Ours is pretty much the same as morning glory's plus some lego biulding (and tidying up!!). They are assessed in small groups so alos the dynamicsof how they interact. Shy children shouldn't be ignored though - you want a mix of types in the classroom i would think.

katwith3kittens · 21/01/2008 13:08

Agree with all of whats been said, and additionally in my experience DD was asked where she lived, to which she replied ' just next door to Alice....'

Hope it goes the way you want.

Heifer · 21/01/2008 13:30

My DD had 20 mins talking/playing with the teacher - no other children present.

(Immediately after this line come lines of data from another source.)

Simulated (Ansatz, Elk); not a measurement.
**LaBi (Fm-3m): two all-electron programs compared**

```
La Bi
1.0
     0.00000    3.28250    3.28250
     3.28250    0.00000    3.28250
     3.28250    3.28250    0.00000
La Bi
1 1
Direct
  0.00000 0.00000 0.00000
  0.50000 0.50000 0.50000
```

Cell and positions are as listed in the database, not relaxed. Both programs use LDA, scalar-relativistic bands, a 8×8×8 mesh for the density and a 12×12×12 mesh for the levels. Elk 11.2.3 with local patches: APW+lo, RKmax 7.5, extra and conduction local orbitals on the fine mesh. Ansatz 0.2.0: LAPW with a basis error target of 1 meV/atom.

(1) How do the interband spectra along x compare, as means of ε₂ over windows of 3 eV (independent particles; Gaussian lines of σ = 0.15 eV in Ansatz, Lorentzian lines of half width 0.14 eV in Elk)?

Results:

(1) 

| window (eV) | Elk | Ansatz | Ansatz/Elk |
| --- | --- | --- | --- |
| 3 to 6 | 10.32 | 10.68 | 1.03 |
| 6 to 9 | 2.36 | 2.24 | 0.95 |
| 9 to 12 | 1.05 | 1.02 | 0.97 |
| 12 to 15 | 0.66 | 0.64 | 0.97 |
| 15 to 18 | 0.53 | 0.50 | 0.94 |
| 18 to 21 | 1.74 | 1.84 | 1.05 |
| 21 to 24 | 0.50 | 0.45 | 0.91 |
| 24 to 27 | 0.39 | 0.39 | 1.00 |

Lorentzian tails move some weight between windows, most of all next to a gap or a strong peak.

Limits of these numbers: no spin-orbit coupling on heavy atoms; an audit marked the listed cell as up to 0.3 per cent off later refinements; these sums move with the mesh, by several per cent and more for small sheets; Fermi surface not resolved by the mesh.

The teacher talked to DD a little bit, asking her questions about her, (how old, family, where she lived etc)

Then went off to play. She asked DD to copy her whilst drawing, then shape naming, colour testing, counting, size sorting etc.

She read DD a story then asked her questions on it, and finally did a few puzzles.

DD enjoyed it nothing stressful.

I was allowed to stay in the room (in fact DD was sat next to me at the start of the meeting, then they both moved off to the other side of the room for the rest of the testing (about 15 mins)

Good luck with it all.

breeminor · 21/01/2008 15:27

My DD went for one of these and from what I gathered (I mainly have the word of DD to go by) he just played with some toys and then the teacher read a story (gruffalo) and then they asked some questions. He did not know he was being tested and just thinks he went for a play day at his new school.

I asked the head what they were looking for and they said it was to see how they interacted with other children, could they follow instructions, were they able to share, sit still and listen to a story etc.
They said if a child was aggressive or completely uncommunicative they probably would not get in. They also said if parents were worried they could come in with their DDs. A few parents opted for this.
I chose not too as I thought it might send a negative message about me or DD.
Good luck with it all tomorrow.

SaveScrabulous · 21/01/2008 15:34

Bree - ds's prospective school said very similar - the child who is disruptive or sits totally withdrawn worries them.